Jaume Albardaner

Active vision system for searching detecting and localizing objects in a real assistive apartment.

Home
Assistive

Level: Big project (Bachelor's thesis)
GitHub Repository: Privated
Grade: A (9.5 out of 10)
Publication: https://upcommons.upc.edu/handle/2117/354403

What is an "Active vision system for searching detecting and localizing objects in a real assistive apartment"?

As the name of the project implies, this system has to detect certain objects, and if one is detected, it is able to deduct its location within the assistive apartment. An "assistive" apartment is like any other apartment, with the difference that it has been prepared for people who may have a harder time performing everyday tasks. Whatever the reason may be.

The apartment

The project has been developed in the Perception and Manipulation lab, at the Institut de Robòtica i Informàtica Industrial.
This lab includes a simulation of an apartment:

The project

This project was separated in three parts, the first two being the main scope of the project and the last one being a later addition:

Object detection
Efficient search
Robot commanding

Object detection

In order to be able to locate objects within the apartment, the system had to first be trained to recognize those objects. After surveying the state of the art in object detection, YOLOv4 was chosen as the algorithm to use. However, in order to use it a dataset with the images of the objects that had to be detected had to be obtained.

The dataset

The lab had part of the YCB object set available, which is why initially I set out to find if somebody had previously uploaded such a dataset.

Initially it seemed that somebody had done exactly that, as it can be seen in the following website: https://okabe.dev/ycb-video-dataset-download-mirror/.
However, after training a model with the entire dataset, not only did it not detect the objects, it detected additional objects where there were none.
Thereafter, I set out to generate my own dataset taking into consideration everything that has to be accounted for:

Pose change

Lighting change

Occlusion

Afterwards, I relied on the tool provided in the YOLO repository to label the objects that appeared in eavery picture individually:

The camera

The camera that was used in this project was an Amcrest IP3M-941W-UK. It was located at the ceiling of the simulated apartment.
In order to give it commands, a Python library was used. Thereafter most of the project was developed in this language.

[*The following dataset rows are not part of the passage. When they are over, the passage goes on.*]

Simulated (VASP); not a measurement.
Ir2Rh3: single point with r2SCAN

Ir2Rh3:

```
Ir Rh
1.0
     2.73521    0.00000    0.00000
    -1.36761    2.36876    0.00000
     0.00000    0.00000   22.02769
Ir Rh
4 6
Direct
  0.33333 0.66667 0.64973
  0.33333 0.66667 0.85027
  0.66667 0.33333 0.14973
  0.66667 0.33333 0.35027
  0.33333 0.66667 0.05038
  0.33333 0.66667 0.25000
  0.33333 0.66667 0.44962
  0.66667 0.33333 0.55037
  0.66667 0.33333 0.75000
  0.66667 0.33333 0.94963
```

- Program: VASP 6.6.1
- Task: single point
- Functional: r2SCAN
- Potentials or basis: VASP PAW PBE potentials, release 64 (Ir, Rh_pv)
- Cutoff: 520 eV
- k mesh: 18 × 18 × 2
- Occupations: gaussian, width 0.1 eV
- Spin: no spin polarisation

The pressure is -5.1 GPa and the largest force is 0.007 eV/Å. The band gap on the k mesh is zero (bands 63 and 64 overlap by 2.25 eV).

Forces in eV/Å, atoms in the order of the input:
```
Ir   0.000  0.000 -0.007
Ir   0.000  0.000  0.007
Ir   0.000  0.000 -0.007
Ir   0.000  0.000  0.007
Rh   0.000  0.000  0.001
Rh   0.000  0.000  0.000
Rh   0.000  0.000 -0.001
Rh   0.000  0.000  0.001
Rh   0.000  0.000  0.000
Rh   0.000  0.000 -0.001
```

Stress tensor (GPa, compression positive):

Although the dataset was obtained from a different camera, the resulting model was still capable of finding the trained objects with a very high precision:

Efficient search

Although the camera was now capable of detecting whether there was an object in its scope or not, it had to find the object as fast as possible. In order to do this, an object was tracked throughout the day inside of the apartment. This yielded a heatmap that described the likelihood of finding the object in each position depending on the time of day:

And if this probabilistic map was projected onto the apartment, each possible site could be discretized into a location. In this example, the object could be in three different locations: the bookshelf, the sink or the table:

In order to look through the different locations to find the object as fast as possible, three models were considered:

Sorting by %: This model checks each preset in a decreasing probability fashion.
Current configuration’s best: This model takes into account the current position of the camera and moves towards the one that presents the highest probability × proximity value.
Brute force: This model takes into account the current position of the camera and recursively checks every possible path the camera can take. It then selects the one that presents the highest score. The value each path has consists of the sum of scores from each time the camera must move to a new configuration.

With those three models, four tests were conducted:

T1:Last set preset: We tested this option because in the way we have implemented the configuration of the camera’s presets, the camera remains in the last position set. It also turns out to be the one with the least probability of housing the object.
T2: Highest probability preset: After testing the first option, we wanted to check if moving the camera to the preset with the highest probability made a difference.
T3: Random location: This test was made in order to test if implementing an algorithm that left the camera looking in a random position affected performance.
T4: Random location with delay: Every time we move the camera from one location to another, there is a delay between the moment when the camera stops moving and when the image stops moving. We implemented a wait every time the camera stopped moving, and checked if there were noticeable different results. This test highly penalizes methods that stop on the most places without finding the object.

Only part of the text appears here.